13 Sep 2017
Coal will remain the mainstay fuel for power generation in India in the next two decades despite stiff competition from rapid capacity additions of renewable energy, an official at state-owned Coal India said Tuesday.
Thermal coal, which accounts for about 55% of India's electricity generation, will still account for 48%-54% going up to 2040, even as the country embarks on an ambitious plan to add huge renewable energy capacity, Director of Marketing at Coal India, S N Prasad, said at the Indian Coal Markets Conference in Kolkota.
Coal India was on track to achieve its production target of 1 billion mt by 2019, Prasad said, adding that higher domestic output has saw imports of seaborne cargoes fall 19% year on year in its India's 2016-2017 fiscal year.
"Renewables will definitely pose competition to thermal coal beyond 2020," he said.
Domestic thermal coal supply also faced challenges such as coal quality improvements and improved logistics, Prasad said.
The government has been expediting construction of three railway lines in the eastern states of Chhattisgarh, Jharkhand and Odisha to improve coal transport between mine mouths and power plants.
"The opening up of the railway lines will unlock at least 170 million mt of coal stocks," Prasad said.
In the next two or three years, several coal washeries will be set up to improve the quality of at least 75 million mt of thermal coal and 48 million mt of coking coal, he said.
Coal India is also looking to diversify from the coal business to other segments like fertilizers and solar power generation, Prasad said.

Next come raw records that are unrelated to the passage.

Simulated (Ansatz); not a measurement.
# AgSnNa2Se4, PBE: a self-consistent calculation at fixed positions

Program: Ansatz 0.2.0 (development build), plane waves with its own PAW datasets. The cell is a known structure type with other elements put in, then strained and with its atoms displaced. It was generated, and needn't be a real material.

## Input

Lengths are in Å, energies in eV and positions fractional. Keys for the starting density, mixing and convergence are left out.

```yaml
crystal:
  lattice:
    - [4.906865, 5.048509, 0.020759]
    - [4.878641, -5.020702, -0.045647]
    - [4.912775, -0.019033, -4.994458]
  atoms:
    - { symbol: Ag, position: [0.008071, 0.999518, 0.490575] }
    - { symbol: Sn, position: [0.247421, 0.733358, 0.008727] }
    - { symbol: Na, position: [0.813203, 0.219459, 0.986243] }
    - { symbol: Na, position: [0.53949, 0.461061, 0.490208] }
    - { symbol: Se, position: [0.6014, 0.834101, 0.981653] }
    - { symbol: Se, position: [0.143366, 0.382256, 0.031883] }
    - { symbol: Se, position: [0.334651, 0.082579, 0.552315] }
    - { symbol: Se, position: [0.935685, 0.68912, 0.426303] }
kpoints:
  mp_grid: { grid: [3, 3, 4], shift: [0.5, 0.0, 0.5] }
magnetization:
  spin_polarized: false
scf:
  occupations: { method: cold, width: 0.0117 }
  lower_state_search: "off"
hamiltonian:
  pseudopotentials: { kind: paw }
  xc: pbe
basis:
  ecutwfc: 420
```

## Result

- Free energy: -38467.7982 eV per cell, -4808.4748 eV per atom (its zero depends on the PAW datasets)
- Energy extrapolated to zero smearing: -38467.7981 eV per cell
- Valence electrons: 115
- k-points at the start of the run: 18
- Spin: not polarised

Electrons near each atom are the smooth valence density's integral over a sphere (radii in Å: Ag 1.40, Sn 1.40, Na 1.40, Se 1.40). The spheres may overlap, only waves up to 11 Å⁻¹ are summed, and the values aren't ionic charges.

India has set itself a target of adding 175 GW of renewable energy by 2020, of which solar was expected to account for 100 GW, he said, adding Coal India will be a part of the consortium planning to install about 20 GW of solar power in the next three or four years.
Prasad also said the company, which supplies about 80% of India's coal requirements, was proposing to diversify into iron ore or bauxite mining in coming years, with plans to mine copper overseas as well.
There are no concrete proposals yet, he said. "With our own mining efforts, the country can easily save $4 billion per year in import costs."